Banned Terror Groups Back With New IDs

Team Infidel

Forum Spin Doctor
Washington Times
February 7, 2008
Pg. 15
U.S. cool to Musharraf cease-fire plan
By Ralph Joseph, The Washington Times
ISLAMABAD, Pakistan — Pakistani terrorist groups banned by President Pervez Musharraf before and after the September 11 terrorist attacks on the United States have re-emerged under innocuous-sounding names that exclude words such as "holy war," "army" and "holy warrior."
They include groups linked to the Dec. 27 assassination of former Prime Minister Benazir Bhutto and the 2002 kidnapping and slaying of Wall Street Journal reporter Daniel Pearl, according to the Pak Institute for Peace Studies, a think tank.

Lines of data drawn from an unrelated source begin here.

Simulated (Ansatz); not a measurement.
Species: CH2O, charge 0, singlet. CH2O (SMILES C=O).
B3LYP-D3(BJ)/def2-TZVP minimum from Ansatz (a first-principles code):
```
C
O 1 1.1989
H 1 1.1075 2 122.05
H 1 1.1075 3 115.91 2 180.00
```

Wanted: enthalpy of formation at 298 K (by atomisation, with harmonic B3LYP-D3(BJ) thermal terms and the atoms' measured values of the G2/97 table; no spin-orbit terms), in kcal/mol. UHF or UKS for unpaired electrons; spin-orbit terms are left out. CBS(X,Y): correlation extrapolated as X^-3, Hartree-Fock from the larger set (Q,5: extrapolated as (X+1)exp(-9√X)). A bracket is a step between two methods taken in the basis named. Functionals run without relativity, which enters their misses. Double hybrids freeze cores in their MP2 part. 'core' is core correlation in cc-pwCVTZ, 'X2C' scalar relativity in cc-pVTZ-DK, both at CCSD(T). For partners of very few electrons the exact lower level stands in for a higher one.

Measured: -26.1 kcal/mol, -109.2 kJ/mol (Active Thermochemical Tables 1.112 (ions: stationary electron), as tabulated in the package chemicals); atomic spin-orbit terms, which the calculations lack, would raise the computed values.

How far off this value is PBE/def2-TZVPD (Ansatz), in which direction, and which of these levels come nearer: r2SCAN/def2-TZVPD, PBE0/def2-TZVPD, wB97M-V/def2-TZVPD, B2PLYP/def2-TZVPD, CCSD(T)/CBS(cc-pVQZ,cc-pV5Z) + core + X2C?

In a report released days before the announcement yesterday of a "cease-fire" between the Pakistani government and Taliban militants, the institute said that at least 25 of 104 groups banned by Mr. Musharraf continue to operate.
The latest cease-fire and a separate announcement that the Pakistani government is seeking peace talks with al Qaeda drew a skeptical response from Washington.
"I think everyone understands, including President Musharraf, that agreement with tribal leaders did not in fact produce the results that everyone, including President Musharraf, had intended," State Department spokesman Tom Casey told reporters in Washington.
Mr. Casey was referring to a failed truce last year that permitted al Qaeda to bolster its presence in the turbulent, nuclear-armed country.
Moreover, U.S. officials warned this week that al Qaeda continues to expand inside Pakistan and that the terrorist network is recruiting ethnic Pakistanis living overseas to train in Pakistan for attacks on the West.
Muhammad Amir Rana, author of the report, said militants originally worked under the Muttahida Jihad Council, an "alliance of Kashmiri-based militant organizations restructured in January 2004."
After the restructuring, it was decided that the organizations would no longer use the words such as "jihad" (holy war), "lashkar" (army), "jaish" (army), or "mujahedeen" (holy warriors), to "appear more political than militant," Mr. Rana said.
One of the most notorious, Jaish-e-Muhammad, or Army of Muhammad, was banned on Jan. 12, 2002. But it continues to operate under the name Tehrik-e-Khudamul Islam, or the Islamic Services Movement.
A founder of the movement, Omar Saeed Shaikh, has been sentenced to death for Mr. Pearl's kidnapping and slaying, which took place less than a month after the group was outlawed.
Lashkar-e-Jhangvi, one of the most deadly sectarian groups, which was banned nearly a month before the September 11 attacks, remains active under a variety of names, Mr. Rana said.
Another group, Sipah-e-Sahaba Pakistan, which was banned on Jan. 12, 2002, is now active under the name Millat-e-Islamia Pakistan, or Pakistan Islamic Nation.
Another group calling itself the Tehrik Nifaz-e-Shariat Muhammadi, or TNSM, which reportedly sent a ragtag army of about 10,000 men across the border into Afghanistan shortly after the U.S.-led invasion of October 2001, is still active along the Afghan border.
The TNSM is reported to have given shelter to al Qaeda's No. 2 leader, Ayman al-Zawahri, and probably Osama bin Laden, Mr. Rana said.
Al Qaeda operates at least six militant groups inside Pakistan, he said.
These include Jandollah, a group of about 20 members that operates in the Karachi area.
Last month, police in Karachi arrested four members of the group as they were preparing to carry out suicide attacks in the city.
Other al Qaeda-linked groups in Pakistan include Harkat-ul-Mujahedeen, the al Badr group, Lashkar-e-Ummer and the Harkat-ul-Islami.
A member of the al Badr group is thought to have been involved in the Dec. 27 assassination of Mrs. Bhutto.
A spokesman for Tehrik-e-Taliban Pakistan, a militant umbrella group, told the Associated Press yesterday that the new cease-fire would include the tribal belt along the Afghan border and the restive Swat region to the east where the army also has battled Taliban fighters.
Tehrik-e-Taliban is led by Baitullah Mehsud, an al Qaeda-linked commander based in South Waziristan whom Mr. Musharraf's government has blamed for a series of suicide attacks, including Mrs. Bhutto's assassination.
This article is based in part on wire service reports.